Voters Deserve Say on Judges
April 25th, 2008
Mike Dean has a good column in the Journal Sentinel.
And so, inevitably, we now hear the calls to remove judicial selection from the soiled hands of voters and delegate it to panels of impartial experts uncorrupted by political loyalties and beyond ideological taint. These “experts” would be lawyers, judges, legislators and other insiders, of course, and the unconcealable purpose of the alleged reform is to make sure nothing like the Butler sacking ever happens again.
An expansionist judiciary is useful primarily to those advocating unpopular ideas as a tool to undo or supersede choices made by voters, by elected legislative bodies or by social consensus. On rare occasions, some things do need undoing (the Supreme Court’s own disaster in Plessy vs. Ferguson, for example, which it later had to undo in Brown vs. Board of Education), but far more often the results are troublesome.

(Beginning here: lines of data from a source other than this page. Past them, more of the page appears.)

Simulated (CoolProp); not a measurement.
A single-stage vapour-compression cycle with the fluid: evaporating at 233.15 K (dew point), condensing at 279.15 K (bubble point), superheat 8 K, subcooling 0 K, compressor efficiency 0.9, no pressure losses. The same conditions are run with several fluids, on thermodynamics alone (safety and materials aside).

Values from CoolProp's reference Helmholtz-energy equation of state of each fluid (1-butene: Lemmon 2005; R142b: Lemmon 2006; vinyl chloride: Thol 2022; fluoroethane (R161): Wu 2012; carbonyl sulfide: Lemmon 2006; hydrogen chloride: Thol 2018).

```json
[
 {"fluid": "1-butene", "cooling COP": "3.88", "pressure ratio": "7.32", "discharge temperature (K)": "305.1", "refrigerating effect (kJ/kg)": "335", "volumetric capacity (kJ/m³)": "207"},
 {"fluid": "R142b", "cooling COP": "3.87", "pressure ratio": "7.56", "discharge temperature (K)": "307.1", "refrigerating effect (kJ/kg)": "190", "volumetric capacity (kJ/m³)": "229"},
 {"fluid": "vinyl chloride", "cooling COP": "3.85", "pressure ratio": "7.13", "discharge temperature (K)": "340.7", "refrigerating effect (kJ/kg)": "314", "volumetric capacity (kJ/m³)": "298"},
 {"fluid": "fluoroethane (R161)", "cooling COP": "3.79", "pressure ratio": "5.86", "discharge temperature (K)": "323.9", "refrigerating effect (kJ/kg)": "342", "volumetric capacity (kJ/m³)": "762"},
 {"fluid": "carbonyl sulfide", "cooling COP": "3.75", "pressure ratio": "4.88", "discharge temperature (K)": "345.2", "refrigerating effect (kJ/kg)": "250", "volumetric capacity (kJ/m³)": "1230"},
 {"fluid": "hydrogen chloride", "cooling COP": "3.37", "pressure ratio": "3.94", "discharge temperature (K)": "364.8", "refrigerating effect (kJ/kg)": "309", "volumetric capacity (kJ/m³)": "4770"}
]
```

Not by coincidence, an expansionist judiciary removes societal decisions from the people at large, enabling outcomes to which they demonstrably would not otherwise consent. Since the periodic need to face those pesky voters is the only barrier separating an aggressive judiciary from untrammeled freedom to order up its desired outcomes, it is hardly surprising that the coalescing legal oligarchy would like to remove from the voters’ hands yet one more decision: determining who will be the judges.
The degree of impartiality to be expected from such a process may be fairly inferred from the intensity of its proponents’ support for Butler and their reaction to his defeat. One can hardly imagine the same degree of exasperation if a judge dedicated to applying, rather than making the law, had been voted off the bench.
Apparently unaware that elected state judiciaries was a populist anti-slavery strategy to begin with, the usual suspects are reacting to Butler’s defeat by proposing mechanisms that would eliminate any risk of future setbacks; mechanisms that would allow judges to escape having to face the voters at all. In other words, a maneuver to further insulate the least accountable branch of government, gussied up as reform.
Jefferson’s warning cannot be ignored. It is up to the people to ensure that the most chilling aspects of his prophecy are not realized.